Media Lab Doctoral Seminar – March 23, 2017

Welcome to the Media Lab Doctoral Seminar on Thursday March 23rd from 17:00–19:00, note room change to 426 at Miestentie 3 (Otaniemi), 4th floor.

DOM-L0003 Doctor of Arts at Media Lab Seminar
Responsible  teacher: Prof. Lily Díaz-Kommonen

Presentations by Jana Pejoska and Sanna Marttila. See abstracts below.

Jana Pejoska: Designs for an embodied learning experience

Abstract: The study is focused on the research and development of tools for learning that are designed based on the principles of HCI as an embodied experience as defined by Paul Dourish. Considering that social and learning cultures are from the largest part defined by their media and tools for thinking, working, learning and collaborating, it is crucial that the designs of the learning tools are in balance with the culture they are used but also developed in and for. For these reasons the selected methodological approach is research based design, that aims to respond to the needs and strive for developing functional prototypes in an iterative process that includes the end-users from early stages of the research up to the final prototype.

Acknowledging the fact that information and communication are accessible anywhere and at any time with the help of smart mobile devices for users in developed societies, it is important to understand how the context fosters learning. Mobile learning is ubiquitous, context-aware experience, which can occur in any given environment.

I am interested in tools, whether they are software or hardware that would enable an ease of access to information on site and combine both real-world and digital-world learning resources. The tools should enhance the sensory experience of the user to his/her social and physical environment. This embodied experience evokes certain types of interactions and processes of meaning and value.

The results of the study are prototypes of tools that are made for an embodied experience and evidence on their support in situation when learning occurs.
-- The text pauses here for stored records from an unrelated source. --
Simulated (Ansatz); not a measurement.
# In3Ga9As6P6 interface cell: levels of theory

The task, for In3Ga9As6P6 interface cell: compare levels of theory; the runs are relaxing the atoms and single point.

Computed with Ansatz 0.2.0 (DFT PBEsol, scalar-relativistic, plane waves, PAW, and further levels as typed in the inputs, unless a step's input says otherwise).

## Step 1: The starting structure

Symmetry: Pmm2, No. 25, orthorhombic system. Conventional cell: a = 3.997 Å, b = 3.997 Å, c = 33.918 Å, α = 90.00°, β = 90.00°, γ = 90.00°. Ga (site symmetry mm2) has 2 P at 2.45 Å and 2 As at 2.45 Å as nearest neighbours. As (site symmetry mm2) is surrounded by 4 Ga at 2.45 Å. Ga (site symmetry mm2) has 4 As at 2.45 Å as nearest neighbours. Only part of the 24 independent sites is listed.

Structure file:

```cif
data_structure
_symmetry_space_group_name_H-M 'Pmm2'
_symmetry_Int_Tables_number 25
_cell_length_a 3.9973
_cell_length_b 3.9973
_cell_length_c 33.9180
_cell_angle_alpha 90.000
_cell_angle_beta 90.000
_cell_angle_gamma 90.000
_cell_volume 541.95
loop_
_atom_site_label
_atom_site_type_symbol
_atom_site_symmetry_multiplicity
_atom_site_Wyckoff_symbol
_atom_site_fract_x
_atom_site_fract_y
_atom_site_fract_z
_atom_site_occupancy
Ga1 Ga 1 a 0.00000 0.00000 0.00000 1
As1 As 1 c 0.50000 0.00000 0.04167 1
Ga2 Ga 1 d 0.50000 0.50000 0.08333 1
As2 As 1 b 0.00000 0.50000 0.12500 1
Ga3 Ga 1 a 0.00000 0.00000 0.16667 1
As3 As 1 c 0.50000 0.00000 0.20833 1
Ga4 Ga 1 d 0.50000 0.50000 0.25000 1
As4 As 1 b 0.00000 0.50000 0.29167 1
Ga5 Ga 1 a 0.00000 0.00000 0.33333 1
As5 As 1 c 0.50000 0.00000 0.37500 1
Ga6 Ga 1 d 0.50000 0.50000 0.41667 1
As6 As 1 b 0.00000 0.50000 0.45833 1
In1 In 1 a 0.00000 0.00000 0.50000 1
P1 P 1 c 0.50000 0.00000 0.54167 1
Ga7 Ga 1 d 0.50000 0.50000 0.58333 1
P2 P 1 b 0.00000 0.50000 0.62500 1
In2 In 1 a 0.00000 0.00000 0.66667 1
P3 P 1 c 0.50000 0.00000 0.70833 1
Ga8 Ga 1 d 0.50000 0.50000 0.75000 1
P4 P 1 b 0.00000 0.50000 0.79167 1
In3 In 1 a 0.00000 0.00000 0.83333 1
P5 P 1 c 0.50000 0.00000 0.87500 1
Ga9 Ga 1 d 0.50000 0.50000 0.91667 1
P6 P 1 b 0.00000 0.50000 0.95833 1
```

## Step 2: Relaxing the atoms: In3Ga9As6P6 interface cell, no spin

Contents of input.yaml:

Jana Pejoska is a doctoral candidate in Media Lab whose main interest is in understanding the creation of good tools that can support learning based on embodied experience. She holds a masters degree in Digital Culture from the University of Jyväskylä where she deepened her experience in games and widened her knowledge in serious games for learning for kids. She worked on her own mobile learning games after that and was active in the serious game industry in Finland. Jana’s latest fascinations are wearables for advanced sensory experiences.

Sanna Marttila: Infrastructuring and Commoning for Cultural Commons

Abstract: This dissertation project centers on co-designing open and meaningful access to vast digital archives of cultural and memory institutions. In the thesis the author reflects on her involvement in three design research cases. Two of the cases are design and development projects of socio-technical infrastructural initiatives aimed at contributing, from different angles, to wider public access to and creative re-use of European digital audiovisual cultural heritage. The first information infrastructure aimed to develop a peer-to-peer audiovisual file-sharing system for creative communities and their emerging media practices. The second initiative developed a Europe-wide portal for digital audiovisual heritage. In the third case the author addresses the cultures surrounding information infrastructures, and discusses means of fostering and sustaining collaboration between cultural and memory institutions and their audiences, through analyzing her engagement with a cultural movement. Through this, she investigates how participatory design activities can strengthen interaction and participation in commons-like frameworks, and explores how commoning and infrastructuring practices could support the emergence of common-pool resources and commons culture.

To frame these three cases, the author builds on the concept of commons, understood as particular arrangements for managing and governing shared resources (Ostrom 1990; Ostrom and Hess 2007; Benkler 2013; Bollier and Helfrich 2012). The focus is particularly on the characteristics of what has lately been referred to as cultural commons (Madison et al. 2010; Hyde 2010; Hess 2012; Bertacchini 2012; Björgvinsson 2014). The cases are analysed by combining this broader framing of commons with a discussion of the concepts of infrastructure and infrastructuring processes (Star and Bowker 2002; Karasti 2014).

The thesis puts forward empirically grounded findings for designing socio-technical infrastructures for digital cultural heritage and people’s everyday media practices. It introduces design principles and strategies directed at professionals both in cultural and memory institutions, as well as in the fields of collaborative media design and human-computer interaction. By building upon design research theory and by engaging with design activities, the thesis also explores the evolving field of co-design and participatory design of information and communication technologies (ICT) and its shifts in focus over time. To conclude, the author suggests that Participatory Design should turn more seriously towards open modalities of collaboration and commons to ensure the relevance of PD in the future.

Screen Shot 2017-03-16 at 11.25.57Sanna Marttila is a doctoral candidate in Aalto University, Media Lab. Her doctoral dissertation explores the role of collaborative design in contributing and sustaining of vibrant cultural commons. As a designer Sanna’s interest includes open and collaborative design and creative re-use of digital cultural heritage.